By James Rufus Koren Staff Writer
Created: 06/24/2011 08:49:32 PM PDT

Upland leaders have told the county Board of Supervisors that they don’t want their city cut in half when the county draws new supervisorial districts.

Preliminary maps recently presented to the board show Upland split down 13th and 14th streets.

While the maps are not a formal proposal, Upland leaders say they’re not happy about the idea of the city straddling two districts.

“The smaller the city, the more effect if you divide it,” Mayor Ray Musser said. “The changes need to keep our city whole.”

The maps were presented at a June 17 meeting that was was an early step in the county’s redistricting process.

Every 10 years, following the U.S. Census, counties and states must redraw the boundaries of their supervisorial and legislative districts to make sure districts have the same number of residents.

San Bernardino County’s big but uneven growth in the past decade means the current supervisorial districts will have to shift quite a bit to add or subtract residents.

The sprawling 1st District, which includes most of the county’s desert region, must lose more than 58,000 people, while the 4th District, which represents the southwest corner of the county, will have to gain nearly 41,000.

The meeting gave county residents their first chance to weigh in on just how the supervisors should draw the lines.

Musser said dividing northern and southern Upland would strike a chord in the city.

Residents south of Foothill Boulevard, Musser said, “feel they’re not being treated equally. You bring this up and that’s an emotional thing.”

Upland City Councilman Ken Willis said he sees a partisan political motive in how the city was divided.

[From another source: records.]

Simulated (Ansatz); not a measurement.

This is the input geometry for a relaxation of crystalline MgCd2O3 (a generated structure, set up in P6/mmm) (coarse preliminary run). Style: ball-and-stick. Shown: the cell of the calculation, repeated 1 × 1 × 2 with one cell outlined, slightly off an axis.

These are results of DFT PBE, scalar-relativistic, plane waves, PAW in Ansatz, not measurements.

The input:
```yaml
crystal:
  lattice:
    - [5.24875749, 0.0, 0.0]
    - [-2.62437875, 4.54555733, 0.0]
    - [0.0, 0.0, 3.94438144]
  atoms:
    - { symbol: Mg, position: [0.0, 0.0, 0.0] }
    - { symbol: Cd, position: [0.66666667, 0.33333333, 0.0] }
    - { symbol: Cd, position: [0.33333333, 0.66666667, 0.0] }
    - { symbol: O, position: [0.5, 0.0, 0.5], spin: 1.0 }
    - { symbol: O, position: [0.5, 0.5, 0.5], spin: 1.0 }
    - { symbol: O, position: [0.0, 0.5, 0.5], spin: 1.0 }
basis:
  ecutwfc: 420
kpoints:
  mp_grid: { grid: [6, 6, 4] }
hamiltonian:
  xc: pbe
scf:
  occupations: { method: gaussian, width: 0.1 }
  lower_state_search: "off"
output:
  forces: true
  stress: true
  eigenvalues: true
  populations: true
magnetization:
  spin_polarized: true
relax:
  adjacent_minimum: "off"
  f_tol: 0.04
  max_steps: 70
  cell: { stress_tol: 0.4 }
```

“It looks to me … like kind of a slapstick grab of nice conservative neighborhoods north of Foothill (Boulevard) to pull them down into the 4th District,” Willis said. “It really does look like some old-fashioned gerrymandering to me.”

But keeping Upland whole could prove difficult.

“I think the Upland discussion highlighted the tough choices that face the supervisors,” said Douglas Johnson, one of the county’s redistricting consultants.

The 4th District, which currently includes all of Ontario, Montclair, Chino and Chino Hills, has to take in nearly 41,000 people. The district borders Fontana, Rancho Cucamonga and Upland, but all three cities have far more than 41,000 residents, meaning the district needs to split a city.

“As the Upland folks point out, the district needs to add population, but it can’t add all of Upland and it can’t add all of Fontana,” Johnson said.

He implied Fontana residents might put up a similar fight if the district split off part of their city.